Alarm LED on without any visible reason

aborzenkov · ‎2011-06-03

FAS3140 FMC. After testing power feeds to cabinet (with switching off half of PSUs including one of Brocade switches) I noticed alarm LED on one node (I do not know whether another node had it as well, it was a bit too far away to check). Filer View claimed status is normal, nothing to worry about. /etc/messages confirmed it by message "status returned to normal". All disks were properly MP-HAd. Cluster was enabled. There was no environment failures on any shelf or head. I am not sure what else to check.

How can I find out why alarm LED is lit? More importantly, how should I explain it to customer

The only missed feature right now is that setup is not yet complete so I need to mirror root aggregate. But if this is the reason, alarm LED was not lit before, although aggregate was not mirrored ...

shaunjurr · ‎2011-06-09

Hi,

There are a few software bugs in 8.0.1Px... that can cause this. IIRC, they are fixed in 8.0.1P4 or P5. This might be the cause of your LED error.

I actually have a P3 3070 cluster that also has an amber status led on with no apparent reason. I guess I'll have to get around to trying the upgrade too.

Hope this helps.

aborzenkov · ‎2011-06-10

This is 7.3.5.1.

ChrisHolloway · ‎2011-06-10

I had a similar problem of an inexplicable fault light on a new FAS3210. This bug:

http://now.netapp.com/NOW/cgi-bin/bol?Type=Detail&Display=472202

and the steps in there helped.

PARISALLSTON · ‎2011-06-22

Hi,

You can try logging onto the RLM console and typing events all. This will show all system hardware events captured and logged by the RLM. It may shed some light for you.

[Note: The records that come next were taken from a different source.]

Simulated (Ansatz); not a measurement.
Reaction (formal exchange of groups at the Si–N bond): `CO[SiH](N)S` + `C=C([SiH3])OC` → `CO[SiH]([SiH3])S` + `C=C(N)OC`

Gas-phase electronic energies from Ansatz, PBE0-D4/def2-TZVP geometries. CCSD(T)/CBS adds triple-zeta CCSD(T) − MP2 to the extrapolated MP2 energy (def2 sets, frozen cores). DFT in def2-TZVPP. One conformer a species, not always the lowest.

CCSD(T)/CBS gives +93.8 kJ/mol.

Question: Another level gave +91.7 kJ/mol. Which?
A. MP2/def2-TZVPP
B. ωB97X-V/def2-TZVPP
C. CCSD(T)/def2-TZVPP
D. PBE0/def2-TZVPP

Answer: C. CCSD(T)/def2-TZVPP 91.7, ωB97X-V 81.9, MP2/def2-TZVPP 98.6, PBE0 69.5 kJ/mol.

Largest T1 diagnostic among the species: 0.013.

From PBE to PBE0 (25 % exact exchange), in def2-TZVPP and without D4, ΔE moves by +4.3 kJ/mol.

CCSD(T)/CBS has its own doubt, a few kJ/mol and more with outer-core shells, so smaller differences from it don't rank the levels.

Another thing would by to read the syslog messages in the /etc directory. These only go back six weeks, mind, before being over-written.

I had a custy with a 3210 who had their amber light come on and they couldnt find out the cause. Turned out the filer had an episode a couple of weeks earlier where it lost its ability to check the battery state for the NVMEM, which it had since rectified, but hadn't and couldn't clear the error log properly. In the end we had to perform a failover and remove/re-seat the affected to perform a ND power cycle of sorts.

Hope this helps.